Philippines suspends Manila airport flights as volcano spews ash

People take photos of a phreatic explosion from the Taal volcano as seen from the town of Tagaytay in Cavite province, southwest of Manila, on January 12, 2020. BULLIT MARQUEZ/AFP via Getty Images. Sketched by the Pan Pacific Agency.

MANILA, Jan 12, 2020, Reuters, PhilStar. The Philippine airport authority on Sunday suspended flights at Manila’s international airport after a volcano in nearby Batangas province spewed a giant plume of ash, CNBC reported.

The Taal volcano generated a 1-km (0.6 mile) high ash plume accompanied by rumbling sounds and tremors earlier in the day, indicating increased unrest that could lead to a hazardous eruption in weeks.

“Flight operations at the Ninoy Aquino International Airport have been temporarily suspended due to the volcanic ash from the eruption of Taal Volcano,” the Manila International Airport Authority tweeted.

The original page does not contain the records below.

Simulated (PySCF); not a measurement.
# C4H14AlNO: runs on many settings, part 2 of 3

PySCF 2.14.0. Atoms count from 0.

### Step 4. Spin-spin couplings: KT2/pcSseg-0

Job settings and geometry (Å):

Passengers have been advised to coordinate with their respective airlines for details on flight schedules.

Phivolcs further raised the alert level of Taal Volcano to 4 as the eruptive activity at the main crater continues to intensify, spewing massive plumes 10 to 15 kilometers-high that contain rock fragments and raining wet ashfall to as far as Quezon City, The Philippine Star reported.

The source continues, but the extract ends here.